NZD/USD fell over 200 pips peak to trough on a one-two punch from both central banks: a relatively hawkish Federal Reserve and perhaps the end of the tightening cycle in New Zealand send the pair down the shaft.
What’s next for kiwi/dollar?
The Federal Reserve not only ended its third QE program, but also offered a hawkish view of the labor market. In addition, Yellen and her colleagues did not seem worried about inflation. If reading between the lines of the wording seems complicated, the fact that we had a dovish dissenter when usually the dissenters are hawkish is very telling.
Two hours later, the Reserve Bank of New Zealand made its decision. as expected, Wheeler and his colleagues left the Official Cash Rate at 3.50%. They hiked it four times and then signaled a pause.
This now looks like more than a pause: the RBNZ removed its reference to further tightening. That reference was tied to inflation, but inflation in New Zealand has certainly fallen.

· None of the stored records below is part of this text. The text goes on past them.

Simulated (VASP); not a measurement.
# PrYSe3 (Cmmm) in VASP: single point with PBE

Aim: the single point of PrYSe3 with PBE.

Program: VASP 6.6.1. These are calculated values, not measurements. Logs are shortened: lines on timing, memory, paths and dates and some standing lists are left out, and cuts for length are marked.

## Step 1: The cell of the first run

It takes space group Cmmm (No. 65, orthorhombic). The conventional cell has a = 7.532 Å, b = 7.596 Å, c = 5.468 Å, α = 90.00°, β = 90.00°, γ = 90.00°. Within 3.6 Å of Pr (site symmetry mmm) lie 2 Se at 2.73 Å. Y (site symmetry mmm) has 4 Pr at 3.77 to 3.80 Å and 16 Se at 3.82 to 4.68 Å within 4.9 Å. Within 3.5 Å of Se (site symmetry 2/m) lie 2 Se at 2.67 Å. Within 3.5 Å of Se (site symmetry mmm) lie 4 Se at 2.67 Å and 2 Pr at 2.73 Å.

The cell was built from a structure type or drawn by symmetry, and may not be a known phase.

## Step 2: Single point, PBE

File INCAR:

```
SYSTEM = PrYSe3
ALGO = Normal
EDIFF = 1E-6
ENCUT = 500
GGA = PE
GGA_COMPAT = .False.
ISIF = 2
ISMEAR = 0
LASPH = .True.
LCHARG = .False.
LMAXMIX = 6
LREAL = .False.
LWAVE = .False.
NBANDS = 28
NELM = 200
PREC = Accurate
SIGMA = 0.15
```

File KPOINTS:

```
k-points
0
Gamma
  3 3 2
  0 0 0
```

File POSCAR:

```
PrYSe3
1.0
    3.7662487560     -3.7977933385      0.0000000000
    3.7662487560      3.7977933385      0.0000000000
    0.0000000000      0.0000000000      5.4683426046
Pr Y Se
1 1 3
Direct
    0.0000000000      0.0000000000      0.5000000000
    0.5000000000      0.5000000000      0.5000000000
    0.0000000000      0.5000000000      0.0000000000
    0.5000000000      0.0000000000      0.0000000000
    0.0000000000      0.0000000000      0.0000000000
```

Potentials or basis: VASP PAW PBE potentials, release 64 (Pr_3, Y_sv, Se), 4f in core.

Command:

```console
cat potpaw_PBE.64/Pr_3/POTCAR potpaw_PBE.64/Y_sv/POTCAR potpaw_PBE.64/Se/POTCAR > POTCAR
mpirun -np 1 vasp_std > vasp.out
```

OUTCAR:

In addition, the RBNZ hit the kiwi when it was already down, and not for the first time: the statement not only said that the levels of NZD are unsustainable and unjustifiable, but also said it expects to see “a further significant fall for the New Zealand dollar”.
The pair is at the lower end of the range, back to levels last seen when the New Zealand government and the central bank made statements about the strength of the kiwi. The Prime Minister would like to see it at 0.65.